(T2108 measures the percentage of stocks trading above their respective 40-day moving averages [DMAs]. To learn more about it, see my T2108 Resource Page. You can follow real-time T2108 commentary on twitter using the #T2108 hashtag. T2108-related trades and other trades are posted on twitter using the #120trade hashtag)
T2108 Status: 55%
VIX Status: 16.2%
General (Short-term) Trading Call: Hold with a bullish bias. (click here for a trading summary posted on twitter)
Reference Charts (click for view of last 6 months from Stockcharts.com):
S&P 500 or SPY
SDS (ProShares UltraShort S&P500)
U.S. Dollar Index (volatility index)
VIX (volatility index)
VXX (iPath S&P 500 VIX Short-Term Futures ETN)
EWG (iShares MSCI Germany Index Fund)
CAT (Caterpillar)
Commentary
Momentum seems to be rebuilding for the market. T2108 has soared over the last two days and now sits at 55%. I tweeted yesterday that the T1208 at 47% broke the April downtrend and confirmed the gaining momentum indicated by the S&P 500’s strong rally day that punched through the 50DMA. Now, the index is at 3-week highs. The chart below also shows the firm support the index has experienced at the last breakout line (which also coincides with last year’s highs).
The volatility index is also dropping. It has confirmed resistance at 20 once again. Accordingly, VXX, the volatility ETN, has plunged and is right around the corner from fresh all-time lows.

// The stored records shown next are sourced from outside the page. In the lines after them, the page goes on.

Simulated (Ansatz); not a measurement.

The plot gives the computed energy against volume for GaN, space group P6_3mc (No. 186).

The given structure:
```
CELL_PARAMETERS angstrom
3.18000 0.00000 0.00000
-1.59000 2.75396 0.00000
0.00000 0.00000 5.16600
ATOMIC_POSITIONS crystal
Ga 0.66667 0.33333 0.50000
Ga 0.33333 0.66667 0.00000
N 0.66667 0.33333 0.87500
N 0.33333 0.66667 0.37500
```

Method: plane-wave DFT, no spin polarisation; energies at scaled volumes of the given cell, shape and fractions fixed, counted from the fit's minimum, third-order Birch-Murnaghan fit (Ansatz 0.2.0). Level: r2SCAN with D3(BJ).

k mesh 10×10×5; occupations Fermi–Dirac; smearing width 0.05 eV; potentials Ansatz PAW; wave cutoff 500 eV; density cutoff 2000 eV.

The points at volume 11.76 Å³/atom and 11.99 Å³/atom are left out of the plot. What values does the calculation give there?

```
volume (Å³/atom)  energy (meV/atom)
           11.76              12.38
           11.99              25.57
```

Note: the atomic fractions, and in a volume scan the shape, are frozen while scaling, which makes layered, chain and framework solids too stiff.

On the trading side, I find myself disappointed by a lack of VXX puts and SSO calls. I did not replenish my VXX puts after last week’s April expiration, and only have one May VXX put on hand. I bought tentatively into Monday’s big sell-off with May SSO calls first and then a fortuitous execution near the lows of the day on weekly SSO calls. I sold all of them into Tuesday’s lift, thinking the momentum looked poor. Unfortunately, I did not recognize that the odds had shifted toward a retest of the highs from the recent churn up and down and around the critical breakout support line. Moreover, T2108 was at relatively attractive levels in the 30s. Even a day’s worth of additional patience would have generated a large amount of additional profit. Another lesson learned!
Going forward, I am anticipating T2108 to hit overbought conditions by sometime next week. This means my trading call shifts back to a bullish bias for now (note, I have not had a bearish bias since the major strategy change in early March). The stars seem well-aligned for May’s trading to start with T2108 overbought. Such an event will add one more reason for traders to sell in May. May will deliver a tumultuous mix of bearish technical signals from foreign exchange, macroeconomic weakness from Europe, and a T2108 history that suggests we should expect the rebuilding momentum to kick-off another sustained rally. I adjust my expectations, if needed, after I see how and where the S&P 500 trades once T2108 trips into overbought territory.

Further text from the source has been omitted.